A Sarasota Bay shoreline moved a significant step closer to being developed Thursday, despite local environmentalists arguing it is the bay’s last long stretch of pristine mangroves.
In a 3-2 vote, Manatee County Planning Commission recommended approval of developer Carlos Beruff’s Aqua by the Bay — a proposed 2,894-home development on 529 acres between El Conquistador Parkway and Sarasota Bay, just at the south end of 53rd Avenue West. It will go before the Board of County Commissioners on May 4 for final approval.
“It’s not perfect, but I don’t see any specific things in here that I would say needs to kill the project,” planning commission member Tim Rhoades said.
As part of Aqua by the Bay, the development team told planning commissioners that no mangroves are proposed to be affected by the project.
“There are no shoreline impacts,” said Ed Vogler, the attorney representing Beruff. “There is no mangrove trimming allowed. The water quality would be enhanced.”
Beruff attended Thursday’s hearing, but did not speak about the project.
Joel Christian, Manatee County’s environmental planning division manager, said mangroves and sea grasses would not be affected. And no dredging is proposed as part of Aqua by the Bay, he said.
“This isn’t something we took lightly,” he said, adding that there were a lot of concerns with it initially.
There are “added layers of review by state and federal government to assure no adverse water quality impacts to the bay,” Christian added.
A proposed mitigation bank on the property was also mentioned several times during Thursday’s hearing. In December, the Florida Department of Environmental Protection gave notice of the intent to issue the mitigation bank permit, but local environmental groups have called for an administrative hearing to challenge the decision. The Army Corps of Engineers has yet to decide to issue its version of the permit.
“The mitigation bank is not part of this application,” Christian said. “We are reviewing what they are proposing to us.”
Vogler said the mitigation bank would enhance the project.
“We think a mitigation bank is a really good idea and we have applied for one,” Vogler said.
Even still, environmental concerns dominated much of the public comment Thursday. The majority of public comment was against Aqua by the Bay.

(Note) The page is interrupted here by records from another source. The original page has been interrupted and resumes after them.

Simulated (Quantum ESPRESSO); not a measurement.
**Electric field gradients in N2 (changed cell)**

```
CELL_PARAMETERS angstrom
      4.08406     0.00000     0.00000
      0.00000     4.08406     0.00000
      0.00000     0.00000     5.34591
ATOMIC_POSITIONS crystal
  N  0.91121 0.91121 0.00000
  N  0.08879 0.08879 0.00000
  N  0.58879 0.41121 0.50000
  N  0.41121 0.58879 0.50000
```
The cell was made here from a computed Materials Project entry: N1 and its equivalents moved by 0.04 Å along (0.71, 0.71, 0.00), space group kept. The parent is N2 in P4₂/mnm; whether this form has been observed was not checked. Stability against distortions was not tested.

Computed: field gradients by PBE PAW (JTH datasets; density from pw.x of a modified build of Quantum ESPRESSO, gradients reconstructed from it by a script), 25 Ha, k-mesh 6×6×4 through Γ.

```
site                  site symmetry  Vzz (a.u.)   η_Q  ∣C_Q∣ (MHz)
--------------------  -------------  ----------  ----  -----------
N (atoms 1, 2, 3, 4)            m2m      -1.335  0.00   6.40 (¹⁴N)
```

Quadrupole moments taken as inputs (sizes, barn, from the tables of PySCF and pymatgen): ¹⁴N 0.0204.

Pointing to a petition with more than 1,000 signatures against the proposal and almost 200 emails sent to the county, Manatee’s Sierra Club co-conservation chair said they show the “great community concern for natural resources on site.”
“This is Manatee County’s last great place,” Stuart Smith, said. “We don’t have anymore.”
Smith argued that the application for the project violated the core values in the county’s Comprehensive Plan. Someday, Smith said, the developer may instead figure out how to develop the property with the respect that it deserves.
“This is not the day,” Smith said.
Kathe Fannon, a fourth-generation fisherman in Cortez, said once the shoreline is gone, it’s gone.
“We have an opportunity to stand up, make ourselves be heard,” she said. “If you approve this, there is no Old Florida left.”
The development’s previous iteration, called Long Bar Pointe, was denied in 2013. A subject of legal challenge, Long Bar Pointe was once planned to include up to 3,600 homes, 192,000 square feet of commercial space, a hotel, a conference center and a marina and navigation channel.
After Manatee County Commission in 2013 denied amendments to the county’s Comprehensive Plan, Long Bar Pointe developers Beruff and Larry Lieberman filed an $18 million suit against the county over their claimed right to develop shore lands at the property.
But both then-Circuit Judge John Lakin and the Second District Court of Appeal ruled in favor of the county on all issues in the case.
“The county owes nothing to the developer,” Manatee County Attorney Mickey Palmer said at the time.